To further analyze the relationship between the basic concepts related to our research, we prepared a knowledge map. For this reason, we used the Yewno Semantic Search Tool  to draw a scientific map of the research concepts. The semantic relationship has four main concepts: investment, investment funds, savings, and retail banking, depicted in Fig. 1. There are overlapping concepts between investment and investment funds, investors, stock traders, investment companies, and several investment instruments, such as private equity funds or exchange-traded funds. The various types of funds and investment portfolios are the most important concepts for investment funds, while performance metrics (e.g., earnings per share, stock valuation) are the most important concepts for investment. Retail banking as a concept refers to several types of banks (a reference to specific companies has been removed from the semantic map), while savings refers to various economic theories around consumption and investment. Our model was formulated with reference to these concepts: the types of investment funds the person finds appropriate are analyzed in relation to the person’s saving and consumption patterns, approach to performance and risk, and the types of assets their family holds to care for the future.
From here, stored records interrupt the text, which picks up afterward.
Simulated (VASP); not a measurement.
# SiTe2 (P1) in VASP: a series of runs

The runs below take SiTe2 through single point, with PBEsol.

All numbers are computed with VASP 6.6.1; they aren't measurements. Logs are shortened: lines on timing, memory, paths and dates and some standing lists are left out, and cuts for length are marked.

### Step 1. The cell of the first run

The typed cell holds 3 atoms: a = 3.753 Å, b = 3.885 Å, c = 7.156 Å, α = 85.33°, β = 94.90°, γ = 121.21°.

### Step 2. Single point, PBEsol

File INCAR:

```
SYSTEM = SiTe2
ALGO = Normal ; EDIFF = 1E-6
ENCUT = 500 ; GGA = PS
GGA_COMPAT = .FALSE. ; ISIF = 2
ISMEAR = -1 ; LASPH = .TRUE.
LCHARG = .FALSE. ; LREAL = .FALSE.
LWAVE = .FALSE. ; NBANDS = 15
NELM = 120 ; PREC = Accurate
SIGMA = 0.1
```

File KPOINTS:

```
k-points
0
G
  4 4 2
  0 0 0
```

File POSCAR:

In summary, the research background shows that many methods have been used to classify and cluster customers and analyze these clusters; however, the use of AI, especially neural networks, is still rare. There are several research studies on customer experience and investment patterns examining customer experiences from different perspectives. They examined this relationship from different aspects, including the impact of demographic factors. Having both categorical and numerical data as a source for clustering presents challenges. The practical use of Kohonen self-organizing maps to overcome these challenges is rare, and practical application is not well documented for analyzing investment patterns. We propose here a novel approach using Kohonen self-organizing maps in combination with hierarchical clustering and describe the practical application of this method. Our research could help companies develop better investment proposals based on customers’ investment patterns using this approach.
Research questions and methodology
This section introduces the methodological approach of the study: the research process, the data collection methods, and the data analysis techniques. It describes how the components are interconnected and form a logical sequence and will evaluate and justify the reasons for the proposed methodological options.
Our main goal is to demonstrate the effectiveness of the two-stage clustering method using Kohonen self-organizing maps (SOMs) and hierarchical clustering by exploring investment patterns in potential retail banking customers. We explored this through answering three research questions:
Could we identify investment patterns using this clustering method?
Could we describe the important investment factors?
Could we recommend appropriate investment products for potential investors?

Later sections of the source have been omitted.